Placeholder Image

Subtitles section Play video

  • Hello, I'm Hank Green, welcome to Crash Course Chemistry.

  • Today we're talking about the most important table ever.

  • Not the table where they signed the Declaration of Independence, nor any table of contents,

  • nor this table right here, nor the stone table of Aslan, NAY!

  • It is the periodic table of elements, a concise, information-dense catalogue

  • of all of the different sorts of atoms in the Universe.

  • Today I want to talk a little bit about the creation of this table, which is, to be clear, one of the

  • crowning achievements of human thought. To start out, though, let's close our eyes and pretend.

  • [Intro music]

  • Imagine you're in Siberia. And you're a thirteen-year-old boy. And your father, who was a professor

  • but had gone blind, leaving your family of more than ten brothers and sisters destitute, has just died.

  • I know, downer.

  • Your mom, to support the family, has re-opened an abandoned glassmaking factory

  • in the small town where you live, largely because she wants to make enough money to

  • send you to school someday. A year passes - the factory burns down.

  • But your mom, she sees your potential; she knows that you have a keen scientific mind and will not see it squandered.

  • So, with your siblings out of the house and on their own, she packs up your belongings,

  • straps them to a horse, and with you in tow, rides 1200 miles through the Ural Mountains

  • on horseback to a university in Moscow.

  • There, on your behalf, she pleads earnestly and effectively, and they reject you.
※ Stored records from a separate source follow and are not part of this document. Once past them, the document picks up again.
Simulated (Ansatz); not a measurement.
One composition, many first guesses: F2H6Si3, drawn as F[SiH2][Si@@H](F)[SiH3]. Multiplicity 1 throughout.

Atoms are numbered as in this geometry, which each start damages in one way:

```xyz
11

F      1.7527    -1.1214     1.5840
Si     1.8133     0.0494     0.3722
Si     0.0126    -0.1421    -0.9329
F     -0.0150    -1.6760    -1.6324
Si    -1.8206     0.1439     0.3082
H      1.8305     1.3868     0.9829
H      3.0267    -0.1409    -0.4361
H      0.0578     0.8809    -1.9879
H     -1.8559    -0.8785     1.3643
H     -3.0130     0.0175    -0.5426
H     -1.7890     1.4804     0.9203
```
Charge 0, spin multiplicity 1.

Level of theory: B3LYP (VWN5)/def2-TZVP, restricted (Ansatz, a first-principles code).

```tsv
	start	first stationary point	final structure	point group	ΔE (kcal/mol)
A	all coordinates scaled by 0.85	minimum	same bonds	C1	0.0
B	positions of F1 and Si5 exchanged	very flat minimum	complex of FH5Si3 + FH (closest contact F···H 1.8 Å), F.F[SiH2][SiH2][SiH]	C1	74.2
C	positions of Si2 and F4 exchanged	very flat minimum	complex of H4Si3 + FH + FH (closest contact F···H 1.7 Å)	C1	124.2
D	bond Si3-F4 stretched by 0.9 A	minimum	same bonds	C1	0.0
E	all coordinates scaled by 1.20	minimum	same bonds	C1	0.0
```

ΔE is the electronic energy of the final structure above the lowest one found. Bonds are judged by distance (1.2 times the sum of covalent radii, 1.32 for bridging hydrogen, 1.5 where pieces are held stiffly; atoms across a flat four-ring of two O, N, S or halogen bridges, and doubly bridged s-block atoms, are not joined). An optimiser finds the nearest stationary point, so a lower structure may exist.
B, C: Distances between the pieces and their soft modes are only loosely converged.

  • So together, you ride another 400 miles to St. Petersburg, to the school where your father

  • had graduated as a scientist, and as luck, or extreme, insane, undeniably Russian persistance would have it,

  • they accept you, and your saddle-worn butt, as a pupil.

  • Your mother, having completed her mission, promptly dies.

  • If you're doing your imagining as I told you, you might feel a tremendous debt to your mother,

  • and a very deep desire to ensure that you achieve something on par with the sacrifices she made for you.

  • And maybe that's one of the reasons why Dmitri Ivanovich Menedeleev became the crown jewel

  • of Russian science, and a theorist who revolutionized how we see the world.

  • Mendeleev spent a great deal of time in laboratories as a student,

  • studying the burgeoning new field of chemistry. He worked with all the elements that you could work with

  • at the time, and his knowledge gave him unique insights into their properties.

  • Those insights would come in handy.

  • Let's all imagine we're Mendeleev again - I like doing that - and that we know a bunch of stuff about chemistry

  • - which, you know, we don't, yet - YET - but we're imagining.

  • So it's the 1860s, and about sixty elements are known to mankind,

  • and their atomic weights are mostly known as well.

  • So the simplest thing was to just sort them in order of their atomic weights.

  • But interestingly, you, because you're a cleverpants, realized that the most significant relationships

  • seem to have nothing to do with the atomic weight.

  • Lithium, sodium, potassium, and rubidium were all extremely prone to reacting with

  • chlorine, fluorine, iodine, and bromine; beryllim, magnesium, calcium and strontium were all similar,

  • but less reactive.

  • But with a quick inspection, you, and to be fair, a number of other chemists, realize that

  • there was a relationship between atomic weights, but it's periodic.

  • At the beginning of the list of elements, characteristics repeat every seven elements.

  • On the side here, we now know that it's every eight elements, but in the 1860s, elements were studied

  • based on their reactivity, so the non-reactive noble gases had not yet been discovered

  • so the period occurred every seven elements.

  • As the mass of the elements increases, the repetition starts to look a little less periodic,

  • though it's certainly still there, it just isn't perfect.

  • Some of your colleagues, they're saying:"Well, such is life.

  • It was perfect repetition early on, but later in the list it gets a little fuzzier."

  • But not you; you become obsessed. Obsessed with the perfection of the periodicity.

  • You write out names and weights and properties of elements on cards;

  • you lay them across your desk, shuffle them, tear them to pieces in frustration, until one day, you realize -

  • that you're simply missing cards.

  • The numbers aren't working, not because there's something wrong with your ideas,

  • but because some elements simply haven't been discovered yet.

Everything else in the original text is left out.